How Restoration Companies Are Valued: EBITDA Multiples, SDE, and What Really Moves the Number

Restoration companies sell on SDE at 2.3-3.5x or EBITDA at 4-8x. The same $3M-EBITDA business is worth $12M at 4x or $18M at 6x. Here is what moves it.


▸ Framework Answer

Restoration companies are valued on a multiple of profit. Small owner-operator shops sell on Seller's Discretionary Earnings (SDE) at roughly 2.3x to 3.5x. Once there is a real management layer, buyers switch to EBITDA, which runs about 4x to 5x for sub-$1M EBITDA, 5x to 6.5x at $1M-$3M EBITDA, and 6x to 8x and up for PE-ready companies. The multiple is not fixed: a $3M-EBITDA business is worth $12M at 4x or $18M at 6x - a $6M difference on the identical business, driven by books quality, scale, diversification, and owner-independence.

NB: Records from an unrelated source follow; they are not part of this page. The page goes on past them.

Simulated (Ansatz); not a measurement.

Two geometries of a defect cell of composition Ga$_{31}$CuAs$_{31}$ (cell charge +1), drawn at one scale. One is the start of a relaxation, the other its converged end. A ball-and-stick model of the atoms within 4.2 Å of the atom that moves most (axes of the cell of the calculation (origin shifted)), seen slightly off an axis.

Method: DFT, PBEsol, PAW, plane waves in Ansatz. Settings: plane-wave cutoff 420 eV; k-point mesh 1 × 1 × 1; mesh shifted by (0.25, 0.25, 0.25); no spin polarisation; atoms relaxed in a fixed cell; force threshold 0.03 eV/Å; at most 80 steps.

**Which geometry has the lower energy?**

How Restoration Companies Are Valued: EBITDA Multiples, SDE, and What Really Moves the Number

A generation of restoration owners is heading for the exit at the same time. The founders who built mitigation and reconstruction companies through the 1990s and 2000s are now 55 to 70 years old, and the demographics are not subtle - a large share of the industry is owned by people who will retire within the decade. Sitting across the table from them is the most aggressive buyer pool the sector has ever seen: private-equity-backed roll-ups consolidating restoration at speed. Servpro (backed by Blackstone), BluSky (Partners Group and Kohlberg), ATI Restoration, and BELFOR Holdings are all actively acquiring, and unsolicited offers are landing in inboxes that have never thought about selling.

If you got one of those offers - or expect to - the first question is almost always the same: what is my business actually worth? This post answers the mechanics. It is for the owner of a $2M-$10M restoration company who knows the offer is coming someday, knows the books are not ready, and wants to understand the math before a buyer uses it against him.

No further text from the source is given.